Sunday, March 22, 2009

assorted poetry

Wendy Cope Making Cocoa for Kingsley Amis (1986) - Cope's first book is a mix of usually spot-on parodies and usually decent personal revelations (unless I'm mistaking more parody for honesty). She often uses set forms, villanelles seem most common, but the one that I really love is "Waste Land Limericks":
In April one seldom feels cheerful;
Dry stones, sun and dust make me fearful;
Clarivoyantes distress me,
Commuters depress me -
Met Stetson and gave him an earful.

Eliot and Wordsworth nursery rhymes also work well and the title poem is a brief gag. Included is some work by her alter ego Mr. Strugnell, a deliberately awful but not unreadable poet.

Lisel Mueller The Need to Hold Still (1980) - I ran across a real jawdropping poem of Mueller's in Garrison Keillor's Good Poems and immediately found a collection. Unfortunately she turns out to be a real hit-and-miss writer. For every "For a Thirteenth Birthday" that intertwines maturing, aesthetic ways of looking at the world and what might be called "realism" Mueller gives us a few others that should have stayed in a workbook. "Picking Raspberries", for instance, starts "Once the thicket opens / and lets you enter / and the first berry dissolves on your tongue" and never improves from there. A longish piece about Mary Shelley never rises above "she had a hard life" while repeating biographical info. Mueller is somebody who would really benefit from a Selected Poems (assuming they were well-selected - obviously she can't be trusted to do it) but not a Collected Poems.

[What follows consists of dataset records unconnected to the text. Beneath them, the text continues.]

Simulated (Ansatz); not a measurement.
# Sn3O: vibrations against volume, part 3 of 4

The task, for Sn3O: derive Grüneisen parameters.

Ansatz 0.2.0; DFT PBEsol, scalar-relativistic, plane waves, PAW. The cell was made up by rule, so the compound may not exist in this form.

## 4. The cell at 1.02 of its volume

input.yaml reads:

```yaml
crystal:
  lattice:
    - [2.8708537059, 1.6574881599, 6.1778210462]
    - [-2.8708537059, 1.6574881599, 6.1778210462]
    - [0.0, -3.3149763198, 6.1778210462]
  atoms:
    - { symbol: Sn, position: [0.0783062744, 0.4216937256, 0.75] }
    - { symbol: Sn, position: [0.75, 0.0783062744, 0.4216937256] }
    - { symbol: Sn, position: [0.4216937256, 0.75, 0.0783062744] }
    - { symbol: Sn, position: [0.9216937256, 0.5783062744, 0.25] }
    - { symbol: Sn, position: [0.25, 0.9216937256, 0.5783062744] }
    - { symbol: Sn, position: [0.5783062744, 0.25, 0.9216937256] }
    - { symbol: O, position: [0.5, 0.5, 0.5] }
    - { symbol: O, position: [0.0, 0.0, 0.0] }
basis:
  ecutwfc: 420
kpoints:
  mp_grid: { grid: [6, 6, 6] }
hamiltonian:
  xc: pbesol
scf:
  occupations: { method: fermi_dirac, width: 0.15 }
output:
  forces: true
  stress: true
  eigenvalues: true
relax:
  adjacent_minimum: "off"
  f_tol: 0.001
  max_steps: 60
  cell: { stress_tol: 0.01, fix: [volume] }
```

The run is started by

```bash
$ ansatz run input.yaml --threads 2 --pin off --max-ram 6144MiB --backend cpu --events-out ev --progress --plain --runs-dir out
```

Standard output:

Tomaz Salamun The Selected Poems of Tomaz Salamun (1988) - This comprises some translations from 1973 and 74 chapbooks done while Salamun was in Iowa along with recent translations by Charles Simic. I have no idea what any of the dates are so that the recent translations could actually be older poems but still I think this gets more interesting as it goes along. Salamun (there should be some diacritical marks in his name but I'm not about to look them up) draws from surrealism and influences like Rimbaud but is too grounded to really be called visionary. Several poems are boastful ("Tomaz Salmun you are a genius / you are wonderful you are a joy to behold") almost like blues lyrics while others are list poems. (The introduction doesn't give any information about what type of form these poems had in the original language.) Others work with nonsequiturs or build stray images around a central theme. A few are quite striking but the bulk seems a bit tossed off.

Jaime Saenz The Night (1982, English trans. 2007) - Bolivian Saenz was certainly a colorful character even if it seems half calculation and half true dementia - pet panther, hiding human body parts under his bed, long trawls through dingy bars, etc. He apparently wrote in many forms (novels, criticism, etc) but his poetry has just started being translated the past few years. The Night is a book-length work, attempting a kind of fever dream vision though to me it sometimes seems a bit forced and not a coherent whole. Perhaps a second reading is in order but why a second based merely on a "perhaps"? The Night isn't in a standard form (or at least none I recognize). Each poetic line is very long, taking up usually two to three lines of type, and each separated by space from the next. The result is more a succession of moments rather than interwoven verse, maybe appropriate for a journey through the night, maybe not. There are cetainly effective moments and enough of them that I'm planning to check out the selected poems.

Benjamin Peret Death to the Pigs, and Other Writings (1988) - Apparently the first English-language collection of Peret and originally published by the indispensible Atlas Press as a "selected writing" (with the slight title change for the US edition from University of Nebraska). The biographical introduction is amazing - Peret is somebody whose full biography would be a blast even if you weren't familiar with his work. But it's that work filling the rest of the book and a bit of a let-down. The poetry tends to be like much other surrealist poetry and instead of being liberating just becomes a long playground taunt where one thing after another is mentioned and that's it. More successful is "Death to the Pigs and the Field of Battle", labelled as a novel though it's certainly not. The images in constant flux work better in prose, at least for me, because there's a flow and a connection, however meaningless. In fact much of "Death" could easily be turned into an animated film, consisting as it does of descriptions of physical transformations. A collaboration with Andre Breton on "Calendar of Tolerable Inventions from Around the World" is a hoot - practically a parody of trivia books before such a thing would be likely. The book closes with a few letters and "polemics".